National Workshop on NAKSHA Programme

Context:

The Lal Bahadur Shastri National Academy of Administration (LBSNAA), in partnership with the Department of Land Resources (DoLR), Ministry of Rural Development, recently conducted a two‑day National Training‑cum‑Workshop (6–7 October 2025) for District Magistrates and Collectors. The workshop is designed to prepare district heads for the upcoming rollout of NAKSHA (National Geospatial Knowledge‑based Land Survey of Urban Habitations). This effort is part of a larger drive under the Digital India Land Records Modernization Programme (DILRMP) to modernize urban land governance using geospatial technologies.

About NAKSHA scheme:

    • NAKSHA (National Geospatial Knowledge‑based Land Survey of Urban Habitations) is a pilot programme launched in February 2025 in 152 ULBs across 26 states and 3 Union Territories.
    • The programme seeks to digitally map urban land parcels, integrate spatial data (via GNSS, GIS, Web‑GIS), and make land records more transparent, verifiable, and accessible to citizens and administrators.
    • It aligns with the broader vision of “One Nation, One Land Record” — bridging rural and urban record systems and reducing fragmentation and disputes.

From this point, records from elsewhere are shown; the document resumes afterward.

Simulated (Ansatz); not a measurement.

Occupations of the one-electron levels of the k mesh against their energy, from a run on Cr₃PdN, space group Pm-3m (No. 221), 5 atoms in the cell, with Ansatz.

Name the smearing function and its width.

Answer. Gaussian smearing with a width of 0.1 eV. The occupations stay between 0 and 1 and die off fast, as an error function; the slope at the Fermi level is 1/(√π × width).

Press Release:Press Information Bureau

About Digital India Land Records Modernization Programme (DILRMP):

The Digital India Land Records Modernization Programme (DILRMP) is a Central Sector Scheme launched by the Government of India in April 2016. It was created by merging and modernizing two earlier schemes — Computerisation of Land Records (CLR) and Strengthening of Revenue Administration and Updating of Land Records (SRA & ULR). Before being renamed as DILRMP, it was known as the National Land Records Modernization Programme (NLRMP) since 2008.

The main objectives of DILRMP are:

·         Digitization and modernization of land records across India.

·         Creating an Integrated Land Information Management System (ILIMS) that links textual records (Record of Rights) with spatial data (maps).

·         Ensuring real-time access to land data, reducing the scope for land disputes and fraud.

·         Improving transparency, accountability, and efficiency in land governance.

·         Enabling citizen-centric services by minimizing the need for physical visits to offices.

·         Helping in planning, taxation, e-governance, and infrastructure development by making land data more accessible and reliable.

Current Progress (as of 2023–24):

·         Record of Rights digitized in ~95% of villages.

·         Cadastral maps digitized in ~68% of required areas across 28 States/UTs.

·         Geo-referencing of maps completed for ~49.1% of villages.

·         Computerisation of Sub-Registrar Offices in ~93–94% of cases.

·         Integration of land records and registration offices achieved in ~75–87% of cases (state-wise variation).

Conclusion:

The LBSNAA–DoLR National Workshop on NAKSHA marks a critical inflection point in India’s journey toward digital, transparent, and accountable urban land management. By equipping district-level leadership with technical, administrative, and regulatory knowhow, the government is laying the foundation for scalable and citizen-friendly land governance. If well executed, NAKSHA can drastically reduce disputes, improve tax bases, enhance planning, and anchor India’s broader ambition of One Nation, One Land Record.